Subject: Re: [boost] Boost Incubator Status Report
From: Robert Ramey (ramey_at_[hidden])
Date: 2014-11-08 20:01:25
Edward Diener-3 wrote
> Having worked for approximately 30 different companies in my career as
> largely a computer programming consultant I am well aware of many
> programming shops, even within major corporations, who have no clue
> about reusability of software.
> There is absolutely nothing Boost can do
> for such places, because the general understanding of program creation
> is so low and in the hands of programming managers and their like who do
> not understand programming design in any way.
> I have fought too many
> losing battles with companies for which I have consulted, trying to
> convince people whose programming talent is low, that using reusable
> libraries such as Boost will make it easier to accomplish their goals.
LOL - you're preaching to the choir here.
But I don't think things are totally hopeless and I think Boost CAN
improve the situation.
I remember when STL became available. There was a lot of negative
reaction due the to fact that it had a lot of unfamiliar concepts
such as function objects, iterators, and others. But slowly it
did get taken up. One reason for this success was the quality
of design of STL (not perfect but as good as C++ permitted),
and the quality of STL documents (SGI website, STL Reference,
(Musser), and Scott Meyers Effective STL.
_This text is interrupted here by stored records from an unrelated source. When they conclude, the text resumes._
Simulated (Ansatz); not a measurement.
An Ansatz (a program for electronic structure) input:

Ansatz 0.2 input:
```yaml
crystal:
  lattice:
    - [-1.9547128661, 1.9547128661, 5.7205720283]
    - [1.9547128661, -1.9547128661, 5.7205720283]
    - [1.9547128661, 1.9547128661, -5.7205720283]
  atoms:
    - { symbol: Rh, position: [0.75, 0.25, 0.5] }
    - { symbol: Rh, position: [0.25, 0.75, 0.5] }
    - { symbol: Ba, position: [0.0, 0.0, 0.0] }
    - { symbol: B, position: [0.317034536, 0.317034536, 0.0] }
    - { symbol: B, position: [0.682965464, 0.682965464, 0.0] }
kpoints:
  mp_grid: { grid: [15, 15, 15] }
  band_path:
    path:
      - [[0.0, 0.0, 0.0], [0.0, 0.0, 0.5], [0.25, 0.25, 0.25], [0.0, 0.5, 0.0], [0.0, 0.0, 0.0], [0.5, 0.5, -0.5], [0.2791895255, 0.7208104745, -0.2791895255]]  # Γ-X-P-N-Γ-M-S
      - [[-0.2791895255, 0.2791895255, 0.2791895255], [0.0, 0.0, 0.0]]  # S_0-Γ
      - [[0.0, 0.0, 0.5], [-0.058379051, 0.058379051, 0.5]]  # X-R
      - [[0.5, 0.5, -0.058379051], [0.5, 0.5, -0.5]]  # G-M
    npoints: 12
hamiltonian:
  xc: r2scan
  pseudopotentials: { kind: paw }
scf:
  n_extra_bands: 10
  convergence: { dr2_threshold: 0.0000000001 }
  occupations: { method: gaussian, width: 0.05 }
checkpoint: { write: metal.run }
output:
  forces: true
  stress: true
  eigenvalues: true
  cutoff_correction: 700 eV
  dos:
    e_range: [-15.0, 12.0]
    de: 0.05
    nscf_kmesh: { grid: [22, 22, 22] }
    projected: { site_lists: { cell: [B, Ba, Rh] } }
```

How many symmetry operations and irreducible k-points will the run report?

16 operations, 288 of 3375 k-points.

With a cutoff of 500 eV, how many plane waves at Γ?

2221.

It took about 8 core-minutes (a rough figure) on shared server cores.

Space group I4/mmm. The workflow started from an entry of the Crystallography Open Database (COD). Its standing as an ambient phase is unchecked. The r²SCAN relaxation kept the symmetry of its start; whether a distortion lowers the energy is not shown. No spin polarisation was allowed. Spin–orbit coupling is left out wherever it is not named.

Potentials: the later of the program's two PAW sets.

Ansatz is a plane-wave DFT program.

To a small extent the same has happened with
Boost and things will likely improve at least for those parts of
Boost incorporated in the standard. Books like Boris Schaling's
will also have a positive effect.
In my view, the single most effective Boost could do is to raise
the standards for documentation of Boost libraries and help
library authors meet these standards. This is a primary focus
of the Boost Library Incubator. There's one big problem however.
There isn't a strong consensus on what high quality C++ library is.
I've tried to make the case for my viewpoint in the incubator
(Advice, Concepts) And I think this has helped some - but still
there are lots of people who I haven't yet been able to sway
to my point of view. This is a work in progress.
For reference - I'll include a short summary of my views on this
a) All template parameters type requirements should be explicitly
b) The above preclude the usage of documentation tools -
specifically DOxygen which cannot support the creation of
documentation in accordance with a) above.
c) All template parameters should be at compile time so that that
the compiler will trap when a user attempts to use a type which
does not meet the documented requirements.
d) C++ does not currently support the above in the language
itself. But this is no reason not to check the parameter types
using Boost Concept Checking Library or other means.
It's not a lot more complex than that - and would seem to me to
be uncontroversial - but there has been a lot of resistance to this
point of view. I'm still working on that.
As an example, I will site the Boost Units library. Not that I'm not
picking on this particular library, there are many examples in Boost, but
this one is close to my heart. This is an incredible piece of work.
Usage of this library would be hugely beneficial in many, many programs.
But the documentation of this library makes it very, very hard to
understand how to use it. A naive programmer cannot simple spend an hour
looking over the documentation and get his own simple example
working. He then moves on - for good reason.
For Boost to continue forward - it has to appeal to the "rest of us".
a) more libraries,
b) of much higher quality,
c) supporting more niches areas,
d) which can be written by more people
That is the motivation and purpose of the Boost Library Incubator.